Orchestrator (2.2.2)

  • No changes.

APC (3.2.2)

  • No changes.

Web Console (9.1.0)

  • No changes.

Guide (3.2.2)

  • Added note indicating the requirement to use Postgres 9.6 for the monitoring database when using AWS RDS.

  • Added note indicating the need to separately administrate utilization of resources by services that are outside the management scope of the Apcera Platform.

Aug 24, 2018

Cluster (3.2.1)

  • Cluster changes
    • NOTE: The 3.2.1 release has not been tested on OpenStack.

    • Corrected the defect so that clusters can be deployed AWS regions that require AWS S3 Signature version 4 for authentication

  • Chef changes
    • No changes.

Orchestrator (2.2.2)

  • No changes.

APC (3.2.1)

  • No changes.

Web Console (9.1.0)

  • No changes.

Guide (3.2.1)

  • Corrected multiple dead links in the documentation.

Mar 29, 2018

Cluster (3.2.0)

  • Upgrade Notes
    • Apcera Platform release 3.2.0 is an LTS release with significant platform changes. Before upgrading to this release, be sure to read the upgrade instructions.

  • Cluster changes
    • DEPRECATION NOTICE: The use of Gluster to provide cluster configured NAS for user applications running in the cluster is deprecated in the Apcera Platform 3.2 release. For user applications requiring HA NAS running in a cluster, Apcera's recommended configuration is to manage external NFS systems and configure an NFS provider for jobs running in the cluster, for example AWS EFS. (The use of Gluster in a cluster for package storage is unaffected by this announcement and is still supported.)

    • Job Rolling Restarts are now supported as an alternative job updating mechanism that support updating jobs with no downtime or loss in level of service.

    • Job routes now support UDP.

    • Enhanced job health monitoring is now available via TCP based "liveness" check for jobs with non-optional ports. The interval between checks is configurable via cluster.conf settings.

    • Fixed issue with Apcera installation error on Azure platform (Raw Terraform install).

    • Fixed issue with terraform bundle for different providers.

    • Updated API/Data changes for new UPD port type and route, including support for separate UDP router component.

    • Fixed bug regarding application performance degradation when writing to STDOUT.

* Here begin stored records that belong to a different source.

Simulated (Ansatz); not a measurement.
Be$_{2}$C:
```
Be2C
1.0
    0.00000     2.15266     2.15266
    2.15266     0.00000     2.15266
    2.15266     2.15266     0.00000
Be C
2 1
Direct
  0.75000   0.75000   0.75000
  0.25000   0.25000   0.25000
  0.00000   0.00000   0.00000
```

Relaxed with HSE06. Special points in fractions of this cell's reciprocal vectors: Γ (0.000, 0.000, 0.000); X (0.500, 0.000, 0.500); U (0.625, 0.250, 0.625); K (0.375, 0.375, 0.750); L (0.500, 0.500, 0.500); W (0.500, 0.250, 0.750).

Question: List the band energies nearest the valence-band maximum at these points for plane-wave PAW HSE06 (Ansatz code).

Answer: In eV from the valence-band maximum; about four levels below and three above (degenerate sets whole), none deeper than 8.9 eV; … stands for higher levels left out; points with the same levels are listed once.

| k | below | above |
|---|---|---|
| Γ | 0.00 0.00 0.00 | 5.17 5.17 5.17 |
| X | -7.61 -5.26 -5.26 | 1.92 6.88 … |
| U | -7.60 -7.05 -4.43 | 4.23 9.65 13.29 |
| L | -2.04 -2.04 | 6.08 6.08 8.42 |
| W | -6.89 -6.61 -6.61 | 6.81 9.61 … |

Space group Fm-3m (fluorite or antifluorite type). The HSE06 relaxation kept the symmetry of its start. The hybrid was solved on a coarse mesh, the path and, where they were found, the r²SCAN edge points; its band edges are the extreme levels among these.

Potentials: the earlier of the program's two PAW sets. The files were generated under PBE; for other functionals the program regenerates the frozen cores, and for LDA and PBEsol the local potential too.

    • Fixed issue with events server performance that can overload central host CPU and DOS the cluster.

    • Fixed issue where active events server clients can cause restart to timeout, and a deploy to fail.

    • Fixed issue with v3.0 / Virtual Network / Stale Discovery Address.

    • Fixed issue where PM gluster client log file names disrupt logrotate.

    • Apache packages configured to log original client IP.

    • Improved addition values in Job syslog output. When log forwarding is initialized, a 'marker' log message is now sent which includes the FQN of the job whose logs are being forwarded.

    • Improved netfilter logs.

  • Chef changes
    • Added sanity check in Chef to ensure that remote_subnets are CIDRs.

    • Implemented changes in Chef to support UDP router as separate component.

    • Added Chef support for CEP-MNO default route.

    • Add Chef support for TCP Liveness Probe variable.

Orchestrator (2.2.2)

  • Updated source compilation environment to use Go 1.9.4.

  • Minor bug fixes for Orchestrator's support for Vault.

  • Minor bug fixes for Orchestrator's backup command. (orchestrator-cli)

  • Minor bug fixes for handling network errors during reboot and deploy.

  • Orchestrator-cli is now included in the release package so that it can update itself prior to deploy.

  • Orchestrator-agent is now included in the release package and is installed during deploy.

APC (3.2.0)

  • Updated LDAP underlying library to support UTF-8.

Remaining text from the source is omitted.